2015-03-19 Thread Prabhanshu Abhishek
Hi,
I am Prabhanshu Abhishek, second year undergraduate student at Indian
Institute of Technology,Kanpur (IIT Kanpur), studying Computer Science and
Engineering.

I am very much interested in the project GitHub/Development tools
integration under Gsoc'15.
I have given much thought on how it can be implemented, can i get feedback
on my implementation. The draft for the proposal:

Creating a tool that will take a thread from a Mailman mailing list and
turn it into a thread on a GitHub issue.

In short:
I propose to make a user interface which will be accessible to the list
administrator. If the administrator thinks that a thread or multiple
threads could be an issue for his/her development organisation's
repository, he/she can mark the thread for posting, and the backend will
process it with the GitHub API to send it to the repository as an issue.

In detail:
1) User interface: A simple webpage that will have an option to mark
threads and a send_to_github button which initiates the backend process to
convert the thread into a series of comments used to raise the issue.

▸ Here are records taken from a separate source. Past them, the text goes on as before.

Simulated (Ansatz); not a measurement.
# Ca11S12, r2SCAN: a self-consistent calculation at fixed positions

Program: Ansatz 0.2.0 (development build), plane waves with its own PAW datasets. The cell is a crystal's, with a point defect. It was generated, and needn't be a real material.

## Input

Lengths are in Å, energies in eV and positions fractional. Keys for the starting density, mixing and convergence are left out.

2) Processing emails: The UI for the administrator will have an interface
to edit emails so as to discard any unwanted piece of the emails (such as
the reply emails containing the previous mails' conversation). The backend
process will also be able to do the initial work for this on its own (as
the previous mail conversation probably starts with ).

3) Github API: The thread's subject will be, by default, used as the main
title for the issue, or the administrator can provide an alternate title.
The backend will find out which other emails are to be posted as comments
(as the emails header contains an in reply to: field). The tool will use
the administrator's GitHub username as the creator of the issue. It will
use OAuth2 authentication with GitHub. The issue comment will contain
content of the email within the original mailing list thread. The tool will
use this information to post the issue to the GitHub repository's issue
tracker, using the GitHub API.
Actually, the user interface can be made available to all the users
subscribed to that mailing list.

4) The backend will be written in Python, which will interact with the REST
API and the GitHub APIs to do all its work.

I have some specific questions also, like:
Should this be a standalone web interface, or should it be a plugin for
HyperKitty or Postorius, or should it be a command-line tool.

Hoping for some feedback on the proposal'draft.

Also,
I think there is no mentor specified to the project, so, i want to ask if
some of you might be interested in this project.